The Dream of Gerontius at the Royal Festival Hall
This wonderful opera/oratorio by Sir Edward Elgar is a work in two parts for orchestra and voice and relates to the journey of a pious man’s soul from his death bed to his judgement before God. It was disastrously premiered in 1900 with the conductor, Dr Hans Richter, receiving his score in the very last minute before rehearsal. However, this debacle was the only dull note for this choral masterpiece, which was eventually performed outstandingly in Germany at the Lower Rhine Music Festival with its co-director, Richard Strauss, exclaiming Elgar as the ‘first English progressive musician’.

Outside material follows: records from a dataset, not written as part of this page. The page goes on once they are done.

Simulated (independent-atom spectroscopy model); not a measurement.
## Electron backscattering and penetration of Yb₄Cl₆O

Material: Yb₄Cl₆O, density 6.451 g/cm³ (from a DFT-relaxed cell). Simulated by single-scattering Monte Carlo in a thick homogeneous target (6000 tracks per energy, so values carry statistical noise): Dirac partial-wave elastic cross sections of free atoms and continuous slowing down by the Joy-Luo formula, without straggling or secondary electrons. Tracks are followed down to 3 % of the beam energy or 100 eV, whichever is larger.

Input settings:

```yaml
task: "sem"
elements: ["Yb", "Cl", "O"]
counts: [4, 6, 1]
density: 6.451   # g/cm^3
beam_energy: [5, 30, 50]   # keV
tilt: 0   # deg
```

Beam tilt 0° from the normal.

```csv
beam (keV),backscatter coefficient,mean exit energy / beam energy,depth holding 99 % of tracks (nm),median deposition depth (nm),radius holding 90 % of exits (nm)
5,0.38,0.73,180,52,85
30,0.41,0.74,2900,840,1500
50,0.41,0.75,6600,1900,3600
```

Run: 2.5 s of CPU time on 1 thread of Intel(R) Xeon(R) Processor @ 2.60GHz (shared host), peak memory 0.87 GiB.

The works calls for a large orchestra, double chorus and top rate of soloists. In this case the wonderful choruses of the ENO and BBC singers came together under the guiding hand of the chorus master of James Henshaw and at times produced a spell-binding performance of great technique and sound. In many ways they were helped by the wonderful conducting of the Australian, Simone Young, who gave us a pacey but caring account of the glorious music. She really put every effort into ensuring the complete coordination between individual singers, the chorus and orchestra, with great attention to the dynamics and phrasing of Elgar’s sensitivity to the Victorian poem by Cardinal John Henry Newman.
Gwyn Hughes Jones sings the tenor role of Gerontius with an emotional ardour and ringing tone, backed by the Irish mezzo soprano of Patricia Bardon as the Angel, whose creamy incisive sounds flowed throughout the evening. The bass of Matthew Rose gave us the Priest and the Angel of Agony, with a splendid deep sound that filled the auditorium.
It was an outstanding evening of vocal deliverance, with the added bonus of the concept lighting by Lucy Carter, which after a tentative start in the first part came into its own with glorious effect in the second part of the evening.